We want to deliver world-class events to Saudi Arabia and inspire local talent: SRJ Sports Investments CEO News

DUBAI: Saudi sporting history will be made on Feb. 24 when Riyadh hosts the country’s first mixed martial arts event, the “PFL Champions v Bellator Champions” at Kingdom Arena.

Having bought the rights for Bellator at the end last year, the Professional Fighters League is set for strong expansion in the region over the coming years, with PFL MENA expected to launch in April.

Working closely with PFL to bring mixed martial arts to Saudi audiences is the PIF-owned SRJ Sports Investments, who in August acquired a $100 million minority stake in the organization founded by Donn Davis in 2018.

“I think combat sports is clearly one of the fastest growing sports in the world,” Danny Townsend, CEO of SRJ Sports Investments, told Arab News. “PFL have demonstrated that they’re innovative and looking at ways to really develop a connection with the MMA community, and particularly, as they view the regionalization of their global league, we’re really excited by that proposition.

“If you think about what we’re mandated to invest in now, it is to invest in sports IP that is global and growing, but equally delivering on our localization strategy, which is to grow the participation, engagement of sports, and combat sports are really important to the Kingdom.”

Townsend joined SRJ in October of last year, having previously spent two years as CEO of the Australian Professional (Football) Leagues, following four years as CEO of Sydney FC.

A month into his role, PFL announced its acquisition of Bellator, with the newly merged brands now providing a genuine rival to UFC.

“We were extremely supportive of the Bellator requisition and worked closely with the PFL and our shareholders on that,” Townsend said. “It was about clearly marking out territory and being a dominant force in the MMA industry. I think with that acquisition and the merger of PFL and Bellator, it really sets those two promotions up into that space, to really start to take points off UFC. They do a fantastic job, UFC, but I think there’s certainly room in the industry for a second player that will continue to work with UFC to grow the sport.”

With its leagues structure, PFL has a different format to UFC and has made clear its intention to become the “Champions League of MMA.”

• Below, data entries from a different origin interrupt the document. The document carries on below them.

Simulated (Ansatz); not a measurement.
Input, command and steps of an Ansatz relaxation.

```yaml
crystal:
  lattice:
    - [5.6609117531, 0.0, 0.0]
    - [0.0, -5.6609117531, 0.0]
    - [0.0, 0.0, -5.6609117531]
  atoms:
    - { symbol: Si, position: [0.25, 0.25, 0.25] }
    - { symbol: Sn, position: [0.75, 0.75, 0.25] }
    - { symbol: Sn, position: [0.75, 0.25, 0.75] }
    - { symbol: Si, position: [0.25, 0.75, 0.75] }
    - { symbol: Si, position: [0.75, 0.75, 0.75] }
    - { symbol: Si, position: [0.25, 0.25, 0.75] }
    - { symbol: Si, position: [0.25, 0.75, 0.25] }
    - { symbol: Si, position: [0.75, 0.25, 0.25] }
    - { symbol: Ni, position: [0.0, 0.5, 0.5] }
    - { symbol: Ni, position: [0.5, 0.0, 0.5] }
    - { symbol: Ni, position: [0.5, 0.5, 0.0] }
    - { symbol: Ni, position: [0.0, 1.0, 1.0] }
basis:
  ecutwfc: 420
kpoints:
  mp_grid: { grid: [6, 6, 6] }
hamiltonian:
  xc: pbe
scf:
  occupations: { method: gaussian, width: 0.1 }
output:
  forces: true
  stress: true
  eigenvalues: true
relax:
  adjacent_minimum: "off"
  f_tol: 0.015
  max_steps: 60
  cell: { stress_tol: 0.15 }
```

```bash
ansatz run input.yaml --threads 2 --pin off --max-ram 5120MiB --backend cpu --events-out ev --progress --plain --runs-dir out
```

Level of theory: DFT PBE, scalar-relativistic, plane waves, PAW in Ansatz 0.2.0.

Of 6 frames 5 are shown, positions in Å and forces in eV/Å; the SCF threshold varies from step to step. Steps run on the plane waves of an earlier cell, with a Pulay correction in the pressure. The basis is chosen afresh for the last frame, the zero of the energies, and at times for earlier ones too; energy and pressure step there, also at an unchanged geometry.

“I think product differentiation is really important to consumers, they want to see different things and they want to be engaged in different ways,” Townsend said. “The pathways format that the PFL are investing in and rolling out around the world, they’ve shown it with PFL Europe, it’s been enormously successful in its first year. We’re launching PFL MENA this year with four events, which are going to be fantastic for the MMA community in the MENA region, and specifically to those in the Kingdom that have aspirations to fight at the highest level. I think you need pathways, and the PFL and Bellator have committed to (these) pathways, and we’re really excited to be a key partner in that.”

PFL already has two Saudi fighters on its books in Abdullah Al-Qahtani and Mostafa Rashed Neda, and the target is to develop more local talent in the coming years.

“I think the plan is really twofold,” Townsend said. “It’s to bring world class in MMA to the Kingdom to inspire young Saudis to participate and learn the craft. I think that’s the first thing you need to participate in. And then you need big development, and the PFL MENA League provides that elite pathway. And in between that, over time, we’ll make other announcements around the commitment to the development pathway in the Kingdom with other stakeholders who are already here in the Ministry of Sport, MMA Federation. So it’s certainly a joint effort. We’ll play our part, but we do that in partnership with other stakeholders.”

Townsend was also delighted at last month’s unveiling of Hattan Alsaif as the first female Saudi fighter to join PFL.

“It’s fantastic, we’re really excited about that announcement,” he said. “It’s about inspiring young females to take up combat sport. At the end of the day, the disciplines within MMA are extremely popular all over the world with females. So we want to make sure that Saudi females have that same opportunity and get inspired by the best of the best. And we’re really excited about that happening in the PFL.”

Townsend was keen to point out that many of these recent landmarks are a result of a Saudi sports ecosystem that already existed.

“Saudi sports culture has been there for many, many years, this is not new,” he said. “Our job is to accelerate the growth of the sector, working with the PIF, with the really important key stakeholders in the Saudi sports ecosystem. That’s the Ministry of Sport, obviously, playing a really critical role, and the General Entertainment Authority. Then bringing fantastic events to the Kingdom, for the Riyadh Seasons and the like. So we really need to rely on working together to ensure that we continue to bring world-class sporting events to the Kingdom to inspire young Saudis to continue to be interested and engaged in participating in sport.”

Ultimately, Saudi Arabia is aiming to develop individuals and teams that can compete for titles at the highest level of international sports, and not just be content to take part.

“The Saudi Arabian football team demonstrated that they’re not a long way away from the top of world football, having performed very well in the World Cup,” Townsend said.

“We’re not trying to create something new, we’re building on some really strong foundations that the Ministry (of Sport) and the federations have been working on and investing in for many, many years.

“I think domestic performance is really, really important, driving engagement with Saudis with domestic sports assets is key,” he said. “Developing elite talent, whether it be in team sports or individual sports, and seeing more Saudis deliver on the world stage, whether that be with medals or just really credible performances in what are extremely competitive global sports. So I think all those component parts are there, I think that our roles as stakeholders and contributors to the industry is to accelerate that growth. And that’s what we’re looking to do through international investments and the localization of those investments.”